TheBloke/Yarn-Llama-2-13B-64K-GGUF · RAM required for full 64k context?

Sep 1, 2023

Sorry if this is a dumb question but I've heard that 360GB RAM is required for a full 128k context of this 13B model, how much does it require for a full 64k context? Is the 10.37 GB requirement for the Q4_K_M quantized version still valid?

TheBloke

Owner Sep 1, 2023

Good question. That RAM requirement is set statically according to the size of the model. I have not measured RAM requirements at extended context.

I'll do a quick test now

TheBloke

Owner Sep 1, 2023

•

edited Sep 1, 2023

OK, I tested Llama-2-7B-64K with -c 65736 and an input file containing plain text which I generated from Transformers tokenizer.decode(..) from 64K wikitext tokens. (I set -c 65736 to allow 200 tokens of reply, not that I got that far.)

RAM usage quickly went to 80GB - this was shortly after I started the command:

At about 20% through the prompt , it was using 87GB RAM, so a growth of 7GB over 20% prompt ingestion. At 30%, it was at 96GB. At 45%, 107GB. At 51%, 115G.

It was also using VRAM at the same time, and eventually went OOM at 60% through the prompt. I didn't tell it to use the GPU, I had -ngl 0, so no weights were cached. But I guess it was using cuBLAS for prompt ingestion.

So I don't know the final RAM figure, and I don't know if RAM usage would have been even higher without cuBLAS on a 48GB GPU.
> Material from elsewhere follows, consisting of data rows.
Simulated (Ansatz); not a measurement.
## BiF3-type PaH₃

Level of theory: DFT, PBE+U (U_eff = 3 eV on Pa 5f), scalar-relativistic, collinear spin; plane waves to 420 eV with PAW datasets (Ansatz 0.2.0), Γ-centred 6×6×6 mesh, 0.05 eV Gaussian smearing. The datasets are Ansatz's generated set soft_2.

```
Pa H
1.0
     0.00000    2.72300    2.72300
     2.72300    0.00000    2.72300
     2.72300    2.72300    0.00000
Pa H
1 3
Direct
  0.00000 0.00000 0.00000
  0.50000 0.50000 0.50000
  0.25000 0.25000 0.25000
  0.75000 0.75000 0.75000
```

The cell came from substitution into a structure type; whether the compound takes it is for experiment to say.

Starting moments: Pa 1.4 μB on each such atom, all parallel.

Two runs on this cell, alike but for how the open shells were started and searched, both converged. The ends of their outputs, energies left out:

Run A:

But getting some very rough figures:

It used an additional 3.5G RAM per 10% of the prompt at 20% through, then 5.3GB per 10% at 30%, and 7GB per 10% at 50% of the prompt. So if by 100% it were using 14GB per 10%, total RAM usage would be 220GB for 7B 64k. Though maybe it'd be even higher than that.

I probably don't have those figures right, but we can definitely see that RAM usage per token is increasing as it gets further, which is expected without flash attention; quadratic RAM/VRAM growth as context increases.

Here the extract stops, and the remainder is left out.